On researching the rental property she had recommended, I discovered that it was located conveniently close to the Vermont Nature Trail. The accommodations looked quite nice; one was called “Strong House”, the other “Nirvana”, and both promised glorious views of a tropical paradise. I booked the larger of the two so that our friend could stay with us, and prepared to leave Bequia with mounting excitement.
Nik and I packed the car with an ice chest filled with food and drinks, then boarded the ferry early; check-in time at “Spirit of the Valley” wasn’t until 3:00, and we had decided to explore the Leeward coast’s beauty throughout the course of the day. It was a lovely drive along the coastal road once the morning traffic had eased, and we stopped often to admire the scenery. Our final destination was Darkview Falls, a site I had never visited and had been looking forward to. The facility at Chateaubelaire had closed for the day (due to the total lack of tourism no doubt) but we were able to find a way in, and enjoyed the rickety bamboo bridge and gushing waterfall in solitary splendor!
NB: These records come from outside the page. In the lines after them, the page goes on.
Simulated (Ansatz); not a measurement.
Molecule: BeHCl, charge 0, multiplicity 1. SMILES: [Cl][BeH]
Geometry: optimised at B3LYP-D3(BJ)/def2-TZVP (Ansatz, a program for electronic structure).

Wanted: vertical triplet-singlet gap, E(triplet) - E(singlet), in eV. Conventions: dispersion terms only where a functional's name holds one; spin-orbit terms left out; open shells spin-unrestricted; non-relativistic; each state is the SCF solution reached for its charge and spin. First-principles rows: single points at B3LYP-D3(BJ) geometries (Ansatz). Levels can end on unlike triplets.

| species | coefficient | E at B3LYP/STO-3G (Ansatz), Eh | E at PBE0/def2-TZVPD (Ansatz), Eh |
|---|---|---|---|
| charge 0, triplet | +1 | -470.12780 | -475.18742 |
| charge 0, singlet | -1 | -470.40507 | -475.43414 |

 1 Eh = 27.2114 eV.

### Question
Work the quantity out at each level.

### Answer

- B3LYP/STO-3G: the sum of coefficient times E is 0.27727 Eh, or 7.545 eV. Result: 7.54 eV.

We arrived at our accommodation, happy to see that it was situated in the foothills of Grand Bonhomme at Buccament Valley. Our friend had assured us that we would like “Nirvana”, but I was blown away by how magical it was! The property was incredibly picturesque; lushly-forested mountains served as the backdrop for a garden filled with fruit trees and tropical blossoms, providing an ambience that far exceeded my expectations. The small house we had booked was simple yet elegant, blending in with nature’s foliage to ensure peace as well as privacy. I loved it!
The following morning, we set out for “Table Rock” with our friend acting as guide, toting cold drinks and sandwiches to see us through the day. Located close to the entrance of the Vermont Nature Trail, the rushing river was just a short hike from where we had parked. When I spotted the powerful water pushing over and around massive boulders I was thrilled, what a beautiful place! The smooth rocks offered some welcome heat; the river was extremely cold, and we alternated dipping in the water, then warming up on the stone slabs. The pull of the flow was quite strong, and I kept a tight grip on the rocks as I bathed to ensure I wasn’t washed away by the water cascading so rapidly downhill. It was a wonderful spot for a picnic; we sat on sun-warmed rocks and happily munched sandwiches, watching the hypnotic surge of the water as it rushed powerfully towards its destination. The area was surrounded by mango and breadfruit trees, and we had it all to ourselves. However, people HAD been there recently; I was disappointed by the unsightly garbage left by others who had obviously enjoyed a cook-out on the rocks, saddened that anyone would desecrate such a pristine piece of nature so thoughtlessly.
From Table Rock we hiked for about 20 minutes to a waterfall emptying into a large, shallow body of water. It was like a tropical rainforest grotto, quite unlike Bequia in every way, and we enjoyed the fresh-water cascade until the sun disappeared and the chill set in. I would have liked to explore the Vermont Nature Trail, but it wasn’t open during the few days we spent at “Spirit of the Valley”. However, I could hear the parrots calling to each other, and their voices added an extra dose of magic to an already magical place. We’ll repeat our visit some-day, because mainland St. Vincent is a beautiful paradise just begging to be explored. What they say is true; a change IS as good as a rest, and that short trip did me a world of good!
Hi Judy, thanks for sharing the photos and story of your day trip. I am Vincentian born but only lived there for a few years (76-78 and 84-86). Dad worked for Barclays, and we moved around a lot (St. Lucia, Antigua, Barbados, St. Kitts), but most of my youth was spent in Bequia. Over two decades ago, my wife and I hiked the Vermont Nature Trail before vising my grandmother in Lapompe, but I am embarrassed to say I don’t know much about Dark View Falls.
Thank you for sharing such a magical place with us — I hope to visit it some day!